Monday, June 12, 2006

>15 common biases that can lead to bad decisions

Decision-Making Biases

1) Availability: Drawing conclusions based only on vivid and recent information.

2) Irretrievability: Failing to think beyond a preconceived notion.

3) Presuming associations: Assuming certain associations exist with no real evidence.

4) Confirmation trap: An unconscious search for supporting evidence that the right decision has been made, while ignoring evidence that a bad decision was made.

Measurement Biases

5) Sample size insensitivity: Reaching a conclusion based on a small sampling of information that does not truly represent the complete situation.

6) Ignoring regression to the mean: Not recognizing that above-or below-average results won't necessarily continue forever.

7) Conjunctive and disjunctive events bias: Mis-estimating the likelihood that certain events will occur when those events must take place for a particular outcome to occur.

Perceptions

8) Insufficient anchor adjustment: Assuming an outcome of an event will be exactly the same as the outcome of a similar prior event without examining differences.

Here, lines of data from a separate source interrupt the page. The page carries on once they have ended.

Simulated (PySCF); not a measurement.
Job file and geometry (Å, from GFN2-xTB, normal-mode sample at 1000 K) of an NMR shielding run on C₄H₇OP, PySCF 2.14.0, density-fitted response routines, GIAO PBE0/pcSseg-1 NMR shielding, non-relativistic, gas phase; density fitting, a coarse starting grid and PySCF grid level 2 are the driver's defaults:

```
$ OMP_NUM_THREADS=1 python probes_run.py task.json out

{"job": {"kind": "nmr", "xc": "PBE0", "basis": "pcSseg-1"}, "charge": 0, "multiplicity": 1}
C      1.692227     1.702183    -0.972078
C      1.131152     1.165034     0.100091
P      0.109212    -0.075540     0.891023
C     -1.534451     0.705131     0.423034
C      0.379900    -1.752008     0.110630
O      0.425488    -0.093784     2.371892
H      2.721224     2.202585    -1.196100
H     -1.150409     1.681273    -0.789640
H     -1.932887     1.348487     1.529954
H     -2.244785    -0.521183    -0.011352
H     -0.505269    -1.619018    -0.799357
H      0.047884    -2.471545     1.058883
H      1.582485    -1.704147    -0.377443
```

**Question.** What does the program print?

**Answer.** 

9) Hindsight: Evaluating a judgment after an event has played out and with perfect knowledge of the outcome.

10) Positive illusions: A tendency toward overly optimistic views of things rather than a realistic assessment.

Taking Biases

11) Avoiding uncertainty:
A preference for stability rather than uncertainty.

12) Asymmetry of risk tolerance: Investors are risk-averse with regard to gains (preferring to sell "winners" and ensure the gain) but risk-takers when it comes to losses (preferring to hang on to "losers").

13) Regret avoidance: Investors tend to feel more regret toward committed actions that have turned out badly rather than omissions that could have turned out favorably.

14) Internal escalation of commitment: The tendency of an investor to increase the support of their initial decision over time.

15) Competitive escalation: The tendency of some investors to view competitors' actions or other investors' collective actions as validating an investment idea.

Recognizing these biases is important. I'm sure if you think about some of the bad trades and investments you've made in the past year, you're likely to discover one of the biases affected your judgment. At least I know I can.

Bottom line - by understanding that these biases exist in your own decision making process will ultimately help you control and overcome them. Print out this list and keep it somewhere so when you take time to analyze your past trades you'll know what to look for.